Fibre Watch: Hard Labour
The Ultra Fast Broadband (UFB) initiative was on the agenda during question time in Parliament yesterday, but despite having some significant ammunition to fire at the Government over its sloppy handling of the UFB, Labour failed to hit its mark.
Responding to a question from opposition telco spokeswoman Clare Curran, Prime Minister John Key said he had no knowledge of the recent controversy involving senior bureaucrat and former Telecom staffer Bruce Parkes.
Parkes was named by a judge as the architect of the telco’s anti-competitive "data tails” regime from the late 1990s.
Admittedly Key has been distracted recently by an extended world trip that included taking in the royal wedding.
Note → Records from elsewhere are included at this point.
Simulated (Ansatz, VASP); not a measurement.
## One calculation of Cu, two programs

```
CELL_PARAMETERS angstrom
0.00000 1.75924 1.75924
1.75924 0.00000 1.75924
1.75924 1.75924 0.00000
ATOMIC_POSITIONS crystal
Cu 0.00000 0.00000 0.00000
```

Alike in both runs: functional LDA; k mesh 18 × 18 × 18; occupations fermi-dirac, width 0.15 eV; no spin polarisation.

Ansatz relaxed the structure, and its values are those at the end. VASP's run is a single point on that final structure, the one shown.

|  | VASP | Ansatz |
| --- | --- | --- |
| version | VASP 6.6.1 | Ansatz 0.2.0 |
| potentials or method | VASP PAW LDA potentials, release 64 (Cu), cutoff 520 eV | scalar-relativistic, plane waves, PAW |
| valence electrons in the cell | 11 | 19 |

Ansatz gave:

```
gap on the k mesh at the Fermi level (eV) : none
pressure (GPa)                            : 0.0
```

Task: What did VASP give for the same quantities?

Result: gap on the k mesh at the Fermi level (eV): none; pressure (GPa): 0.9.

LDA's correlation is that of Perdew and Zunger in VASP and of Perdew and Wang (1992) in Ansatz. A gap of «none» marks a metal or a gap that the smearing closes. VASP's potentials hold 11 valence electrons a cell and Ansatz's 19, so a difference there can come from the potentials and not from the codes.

However it still seems strange he would not have been briefed on a scandal related to a core National Party policy initiative.
After question time, Labour highlighted Key’s surprising admission of ignorance on its blog but I can’t help feeling it missed out on making the most of the opportunity in the house.
Also in Parliament yesterday, Labour failed to put the boot in when National MP John Hayes asked a so-called 'patsy' question of telco minister Steven Joyce about the recently announced Rural Broadband Initiative (RBI).
The question was a chance for Joyce to repeat the line that the $300 million deal it has struck with Telecom and Vodafone "exceeds the government’s Rural Broadband Initiative's objectives”.
However, there has been widespread criticism that – both from a technology perspective, and in terms of market opportunities and competition – the deal is a fizzer.
So it was surprising Curran didn’t embrace yesterday’s opportunity in the house to get stuck into the Minister over the details of the deal.
A new report this week reminded us how important broadband is to our future. Given that, and combined with the clumsy way National has handled aspects of the UFB and RBI, broadband should be a political goldmine for Labour.
Broadband is too important an issue for the country to stuff up. Labour needs to start doing a better job ensuring the Government gets it right.